CNSS certified to conform to NSTISSI 4011The U.S. government certifies courses of study in information security under the Information Assurance Courseware Evaluation (IACE) program. If a course is certified under one of the approved standards, then students are eligible to receive a certificate that carries the seal of the U.S. Committee on National Security Systems (CNSS, left) to indicate they have completed an approved course of study.

My new textbook, Elementary Information Security, has just earned certification that it conforms fully to the CNSS national training standard for information security professionals (NSTISSI 4011).

It can be challenging for an institution to get its course of study certified. Many of the topics are obvious ones for information security training, but others are relatively obscure. Several topics, like TEMPEST, COMSEC, and transmission security, have lurked in the domain of classified documents for decades.

This new text provides a comprehensive and widely available source for all topics required for NSTISSI 4011 certification. An institution can use the textbook along with the details of its NSTISSI 4011 topic mapping to establish its own certified course of study.

IACE Certification Explained

The U.S. National Security Agency (NSA) operates a program to evaluate programs of study for compliance against published U.S. government training standards. Institutions may apply to have their courseware certified. Numerous two- and four-year colleges, universities, and private training academies have earned this certification under the NSA's Information Assurance Courseware Evaluation (IACE) program. Certified courses of study may issue certificates to their students that carry the seal of the U.S. Committee on National Security Systems (CNSS) and indicate they have completed an approved course of study.

In 2012, the IACE program certified a textbook for the first time: Elementary Information Security was certified to conform fully to the CNSS training standard NSTISSI 4011. Institutions may use this textbook to efficiently develop a course of study eligible for government certification under this same standard. Consult the posted topic mapping to NSTISSI 4011 for further details.
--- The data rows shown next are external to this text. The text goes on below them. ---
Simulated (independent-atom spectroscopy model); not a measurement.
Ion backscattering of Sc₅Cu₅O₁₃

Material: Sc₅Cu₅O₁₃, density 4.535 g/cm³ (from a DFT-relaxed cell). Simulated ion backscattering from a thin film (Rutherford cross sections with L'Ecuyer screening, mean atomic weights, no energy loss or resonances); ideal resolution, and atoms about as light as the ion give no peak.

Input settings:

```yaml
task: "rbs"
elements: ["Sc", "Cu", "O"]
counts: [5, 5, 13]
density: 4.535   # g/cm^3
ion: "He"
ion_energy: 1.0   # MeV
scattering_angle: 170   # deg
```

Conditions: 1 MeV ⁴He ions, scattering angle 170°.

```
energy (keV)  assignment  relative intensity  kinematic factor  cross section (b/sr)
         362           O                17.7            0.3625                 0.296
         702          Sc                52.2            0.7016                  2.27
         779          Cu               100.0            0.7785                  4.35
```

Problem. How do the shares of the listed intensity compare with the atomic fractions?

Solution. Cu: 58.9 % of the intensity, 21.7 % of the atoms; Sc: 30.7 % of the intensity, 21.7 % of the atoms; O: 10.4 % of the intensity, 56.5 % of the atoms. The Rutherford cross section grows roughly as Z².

The Curriculum or Courseware Mapping Process

IACE uses a mapping process to show that a particular curriculum or set of courseware complies with a standard. While IACE will certify compliance with several different standards, this discussion focuses on NSTISSI 4011. The mapping process typically goes through the following steps:

  1. Contact IACE to apply for certification. The IACE will establish login credentials on the mapping web site.
  2. Download a copy of the training standard and the spreadsheets provided to assist in mapping.
  3. Identify the courses, current or planned, that will cover the required topics. Consult Elementary Information Security for any topics not covered in existing courses.
  4. Each course should be broken down into separate topics or lectures covered in the course. Each topic required by the training standard must map to at least one of these course topics/lectures.
  5. Fill out a mapping spreadsheet to indicate which courses and which topics/lectures within each course covers each required topic. Consult the Elementary Information Security topic mapping for an example.
  6. If any required topics are not currently covered by a course, either establish a course to cover those topics, or modify lectures in existing courses to cover those topics. Course lecture notes or presentation slides must be available on-line in order to be part of the course mapping.
  7. When all required topics are covered by on-line course notes, the actual mapping may begin. Log in to the IACE mapping web site and start by defining all courses used in the mapping. Each course must be broken into individual topics or lectures, and there should be an obvious relationship between those topics or lectures and the on-line course material (i.e. files or pages containing course notes or lecture slides).
  8. Once all courses are entered, including course topics or lectures, go to “Map Standard” and select NSTISSI 4011. Follow the instructions provided by the site. For each topic, be sure to provide at least one reference to a course topic or lecture. 
  9. Once the standard is 100% mapped, it may be submitted. Double-check the mapping for accuracy and then submit it.

Both the public IACE web site and the mapping web site have help and instructions to guide and simplify the process. However, it will still require several hours of work to enter all of the details.

The mapping instructions sometimes refer to “Entry,” “Intermediate,” and “Advanced” coverage of topics. These do not apply to NSTISSI 4011. To comply with this standard, the curriculum must make the students aware of all topics covered by the standard.

Mapping Schedule

Note that the mapping process is not available at certain times of the year. At present, it is not available between January 15 and March 1. That is the time period during which IACE evaluations take place. Here is the current calendar for IACE certification:

  • January 15: Deadline for the IACE certification cycle. All mappings must be entered and submitted by this time.
  • March 1: Submitted certifications may be complete, and recipients are notified. This is not an official deadline and may vary with circumstances
  • mid-June: Official certificates are presented to successful institutions at the annual Colliquium for Information Systems Security Education (CISSE).
  • Five years later: Certification expires


While Elementary Information Security should make courseware mapping clearer and more accessible for institutions, the process described here is not guaranteed to work. Moreover, the process as described could be changed by IACE without notice. CNSS only certifies that the textbook's contents fully conform to NSTISSI 4011.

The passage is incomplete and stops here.